Tuesday, 10 January 2017

Hopelessly Old Fashioned and Fairy Bread

I must have been born in the wrong century.  When I look at quilt designs, I am drawn to the old fashioned ones more often than the modern, as bright and fresh as they can look.
And I also love to think of the access rural women were given to designs through local newspapers and magazines so often including quilt patterns in their pages as regular items.  I know my grandmothers cut out patterns they came across in this way as they did with recipes.  Perhaps that can account for how some patterns became almost universal in the quilt world.

Dresdan plate, now there's an old fashioned pattern.
And I just love Michelle Ridgway's Dresdan plates.  Michelle just finished co-hosting a 1 Dresdan Plate a month challenge at her blog Michelle Ridgway Designs.  A different colour each month and such pretty fabrics.  She always has such wonderful projects on the go.
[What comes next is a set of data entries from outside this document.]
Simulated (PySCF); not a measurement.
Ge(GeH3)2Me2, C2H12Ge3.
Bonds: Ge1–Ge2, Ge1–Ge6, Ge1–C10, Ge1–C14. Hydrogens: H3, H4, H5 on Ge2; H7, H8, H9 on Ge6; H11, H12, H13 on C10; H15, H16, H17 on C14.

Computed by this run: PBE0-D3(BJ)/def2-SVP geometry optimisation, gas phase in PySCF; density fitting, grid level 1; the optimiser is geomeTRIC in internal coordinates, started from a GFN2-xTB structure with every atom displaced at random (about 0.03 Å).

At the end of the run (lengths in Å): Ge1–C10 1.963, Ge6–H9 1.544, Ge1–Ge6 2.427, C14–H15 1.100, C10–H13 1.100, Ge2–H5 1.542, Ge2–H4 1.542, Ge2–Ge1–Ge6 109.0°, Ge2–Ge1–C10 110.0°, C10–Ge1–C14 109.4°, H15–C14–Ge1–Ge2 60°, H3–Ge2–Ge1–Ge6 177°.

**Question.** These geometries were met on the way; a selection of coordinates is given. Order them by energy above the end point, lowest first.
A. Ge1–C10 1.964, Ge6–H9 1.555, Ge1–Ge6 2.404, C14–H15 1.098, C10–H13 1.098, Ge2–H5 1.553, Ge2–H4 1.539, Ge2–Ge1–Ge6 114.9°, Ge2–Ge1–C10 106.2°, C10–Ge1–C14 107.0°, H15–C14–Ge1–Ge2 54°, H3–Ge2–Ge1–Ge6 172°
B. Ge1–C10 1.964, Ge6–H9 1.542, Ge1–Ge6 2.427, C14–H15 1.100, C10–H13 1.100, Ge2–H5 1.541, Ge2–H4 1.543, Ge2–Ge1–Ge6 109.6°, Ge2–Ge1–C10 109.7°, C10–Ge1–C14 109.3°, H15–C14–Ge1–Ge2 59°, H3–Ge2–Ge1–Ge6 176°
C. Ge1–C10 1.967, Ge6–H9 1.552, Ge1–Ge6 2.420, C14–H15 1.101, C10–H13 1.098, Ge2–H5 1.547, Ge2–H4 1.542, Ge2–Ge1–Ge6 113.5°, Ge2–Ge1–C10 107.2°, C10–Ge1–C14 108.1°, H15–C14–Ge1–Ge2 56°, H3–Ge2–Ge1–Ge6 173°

                                                   


I'm hopelessly old fashioned in lots of other ways too which could be another whole post.

For now finishing my 2016 starts is on my mind.  Here are my Quilty 365 circles hopefully in their last before shot.


I organized them by colours and now have to figure out how to arrange them for sewing together.  I'd also thought about trying to figure out a central medallion to somehow arrange these circles around, if that makes any sense. It would be nice to come up with something clever.  I'll have to do a little research.
 Any ideas, let me know.

And still it snows.  Hubby has been busy keeping our lane way cleared.


The sun was shining and I raced outside to get some sun on snow photos.  Well maybe not raced because by the time I got out, the sun was gone.  So I took this photo instead.  Haven't seen the sun since.

Before I leave you, have you heard of this trend?

Fairy Bread


Image titled Make Fairy Bread Step 5

Here is the recipe as found on Wikihow.

  • 8 slices of fluffy white bread
  • 1/2 cup hundreds and thousands (or colorful sprinkles)
  • 1/2 cup butter (or non-dairy substitute)
Hubby says he'd love to give it a try.